On Fri, Dec 20, 2024 at 12:50 AM Lucas Oakley <soakley@redhat.com> wrote:
Hi Lianbo,

Thank you for your input. It looks good to me, and it tests just fine. Sorry, not calling the routine twice should 

Thanks for the confirmation, Lucas.
 
have come to my mind before submitting. Would you like for me to resubmit a patch with the modifications, 
or would you like to take care of the next steps? This is the first patch I've submitted so I'm not totally sure.

No need to repost, I can help to modify it when merging this one(just make slight changes).
 
Hopefully more to come in the future!

Welcome, Lucas.

Thanks
Lianbo
 

Best regards,
Lucas


On Wed, Dec 18, 2024 at 10:46 PM lijiang <lijiang@redhat.com> wrote:
Hi, Lucas
Thank you for the fix.
On Tue, Dec 17, 2024 at 12:14 PM <devel-request@lists.crash-utility.osci.io> wrote:
Date: Sat, 14 Dec 2024 18:01:14 -0500
From: Lucas Oakley <soakley@redhat.com>
Subject: [Crash-utility] [PATCH] Fix incorrect 'bt -v' output
        suggesting overflow
To: devel@lists.crash-utility.osci.io
Message-ID: <20241214230114.2854910-1-soakley@redhat.com>
Content-Type: text/plain; charset="US-ASCII"; x-default=true

Change check_stack_overflow() to check if the thread_info's cpu
member is smaller than possible existing CPUs, rather than the
kernel table's cpu number (kt->cpus). The kernel table's cpu number
is changed on some architectures to reflect the highest numbered
online cpu + 1. This can cause a false positive in
check_stack_overflow() if the cpu member of a parked task's
thread_info structure, assigned to an offlined cpu, is larger than
the kt->cpus but lower than the number of existing logical cpus.
An example of this is RHEL 7 on s390x or RHEL 8 on ppc64le when
the highest numbered CPU is offlined.

Signed-off-by: Lucas Oakley <soakley@redhat.com>
---
 task.c | 4 ++--
 1 file changed, 2 insertions(+), 2 deletions(-)

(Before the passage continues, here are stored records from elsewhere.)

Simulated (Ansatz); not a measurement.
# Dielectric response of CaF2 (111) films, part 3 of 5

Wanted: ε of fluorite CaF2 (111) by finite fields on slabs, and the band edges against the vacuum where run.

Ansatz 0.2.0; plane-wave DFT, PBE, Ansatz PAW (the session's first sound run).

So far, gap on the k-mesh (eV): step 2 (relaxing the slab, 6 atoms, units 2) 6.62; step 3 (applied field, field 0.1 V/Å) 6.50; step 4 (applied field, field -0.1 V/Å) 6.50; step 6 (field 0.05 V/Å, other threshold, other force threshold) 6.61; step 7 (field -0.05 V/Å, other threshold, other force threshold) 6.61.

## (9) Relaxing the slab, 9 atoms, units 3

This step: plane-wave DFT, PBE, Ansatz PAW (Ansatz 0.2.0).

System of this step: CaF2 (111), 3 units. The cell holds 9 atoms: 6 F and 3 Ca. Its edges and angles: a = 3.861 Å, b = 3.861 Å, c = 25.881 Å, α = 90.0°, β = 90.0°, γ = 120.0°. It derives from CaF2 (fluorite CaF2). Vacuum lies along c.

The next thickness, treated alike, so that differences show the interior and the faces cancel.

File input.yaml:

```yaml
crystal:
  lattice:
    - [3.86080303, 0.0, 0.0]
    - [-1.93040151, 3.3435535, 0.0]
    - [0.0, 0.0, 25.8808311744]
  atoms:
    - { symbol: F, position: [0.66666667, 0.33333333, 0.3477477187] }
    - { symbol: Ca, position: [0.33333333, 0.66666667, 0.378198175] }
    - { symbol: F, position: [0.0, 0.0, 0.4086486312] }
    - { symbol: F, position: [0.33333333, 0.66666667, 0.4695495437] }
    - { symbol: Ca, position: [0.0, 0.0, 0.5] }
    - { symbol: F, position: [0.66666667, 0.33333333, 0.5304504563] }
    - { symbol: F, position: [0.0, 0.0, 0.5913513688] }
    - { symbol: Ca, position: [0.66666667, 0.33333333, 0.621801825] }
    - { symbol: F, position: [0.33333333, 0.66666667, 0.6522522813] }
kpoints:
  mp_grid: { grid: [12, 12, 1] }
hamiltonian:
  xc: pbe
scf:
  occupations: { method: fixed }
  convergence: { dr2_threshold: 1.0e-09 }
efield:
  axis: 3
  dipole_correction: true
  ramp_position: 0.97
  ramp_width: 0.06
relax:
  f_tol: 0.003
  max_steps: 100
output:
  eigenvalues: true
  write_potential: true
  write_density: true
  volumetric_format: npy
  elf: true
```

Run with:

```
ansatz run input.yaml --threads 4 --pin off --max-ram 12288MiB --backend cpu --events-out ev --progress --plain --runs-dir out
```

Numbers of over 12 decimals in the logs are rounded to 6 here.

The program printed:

diff --git a/task.c b/task.c
index 33de7da..93dab0e 100644
--- a/task.c
+++ b/task.c
@@ -11253,12 +11253,12 @@ check_stack_overflow(void)
                                cpu = 0;
                                break;
                        }
-                       if (cpu >= kt->cpus) {
+                       if (cpu >= get_cpus_present()) {
                                if (!overflow)
                                        print_task_header(fp, tc, 0);
                                fprintf(fp,
                                    "  possible stack overflow: thread_info.cpu: %d >= %d\n",
-                                       cpu, kt->cpus);
+                                       cpu, get_cpus_present());
                                overflow++; total++;
                        }
                }

To avoid calling get_cpus_present() twice, I would tend to modify it as below:

diff --git a/task.c b/task.c
index 33de7da2a692..49f771e275c1 100644
--- a/task.c
+++ b/task.c
@@ -11238,6 +11238,8 @@ check_stack_overflow(void)
                }
 
                if (VALID_MEMBER(thread_info_cpu)) {
+                       int cpus = get_cpus_present();
+
                        switch (cpu_size)
                        {
                        case 1:
@@ -11253,12 +11255,12 @@ check_stack_overflow(void)
                                cpu = 0;
                                break;
                        }
-                       if (cpu >= kt->cpus) {
+                       if (cpu >= cpus) {
                                if (!overflow)
                                        print_task_header(fp, tc, 0);
                                fprintf(fp,
                                    "  possible stack overflow: thread_info.cpu: %d >= %d\n",
-                                       cpu, kt->cpus);
+                                       cpu, cpus);
                                overflow++; total++;
                        }
                }

What do you think?


 Lianbo

--
2.47.1